PDF or AFP? XML or XSL-FO? And what about HTML5?
The following article discusses the advantages and disadvantages of the standard formats in output management
The topic of data formats in output management is sure fodder for controversy. Which format is better? The point is moot. All have their purpose – both page-oriented formats like AFP and PDF, and content-oriented formats à la HTML and XML. What really counts are what assumptions a company makes and what its document processing structures are. An operation that prints just a few hundred pages a day has no reason to adopt, say, AFP.

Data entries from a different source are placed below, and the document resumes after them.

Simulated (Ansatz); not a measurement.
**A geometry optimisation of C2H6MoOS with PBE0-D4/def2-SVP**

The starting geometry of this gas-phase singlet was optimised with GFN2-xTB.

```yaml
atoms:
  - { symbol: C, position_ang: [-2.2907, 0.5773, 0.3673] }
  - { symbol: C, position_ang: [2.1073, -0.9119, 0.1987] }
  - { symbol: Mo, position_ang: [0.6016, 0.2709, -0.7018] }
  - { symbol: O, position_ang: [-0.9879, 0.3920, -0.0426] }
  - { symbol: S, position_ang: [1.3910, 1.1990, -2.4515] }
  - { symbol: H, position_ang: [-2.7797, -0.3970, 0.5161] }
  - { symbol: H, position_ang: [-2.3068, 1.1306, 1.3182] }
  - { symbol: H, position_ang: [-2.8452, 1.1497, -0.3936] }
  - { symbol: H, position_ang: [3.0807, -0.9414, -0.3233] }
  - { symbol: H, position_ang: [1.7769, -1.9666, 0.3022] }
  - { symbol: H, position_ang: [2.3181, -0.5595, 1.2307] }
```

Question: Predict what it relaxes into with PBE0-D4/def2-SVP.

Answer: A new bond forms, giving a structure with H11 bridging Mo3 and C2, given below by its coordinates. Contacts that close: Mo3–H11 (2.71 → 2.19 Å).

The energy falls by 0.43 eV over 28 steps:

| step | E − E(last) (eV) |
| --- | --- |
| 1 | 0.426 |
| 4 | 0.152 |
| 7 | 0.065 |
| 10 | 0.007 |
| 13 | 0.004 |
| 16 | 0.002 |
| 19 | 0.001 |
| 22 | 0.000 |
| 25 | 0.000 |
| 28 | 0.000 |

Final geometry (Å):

On the other hand, a company with a daily print volume of several million pages is an altogether different story. For it, there’s no way around AFP. The format originally developed by IBM is the de facto standard for reliable, high-volume production printing. And with good reason: AFP has features that others do not (also see glossary). AFP, for example, offers the most advanced form of print monitoring. If the content output is incorrect or incomplete, an error message is automatically generated. It’s no accident that AFP is the most widely used format in the industrial production of invoices, account statements, securities/portfolio statements, transfer vouchers, insurance policies, and the like.
AFP for reliable, high-quality bulk printing
Moreover, AFP offers definitive management of multi-page display, paper tray control, and simplex-duplex printing – in other words, everything essential for bulk production. Its comprehensive and flexible resource management and compact data stream make AFP a user favorite. Product and application developers value its carefully designed and well-documented architecture. Even serious contenders like PDF can’t come close to AFP print quality – even if the PDF/VT specification was used. In the end, bundling the bulk-printing benefits of AFP with the extreme flexibility of PDF is just a compromise (see glossary for benefits and specifications of PDF).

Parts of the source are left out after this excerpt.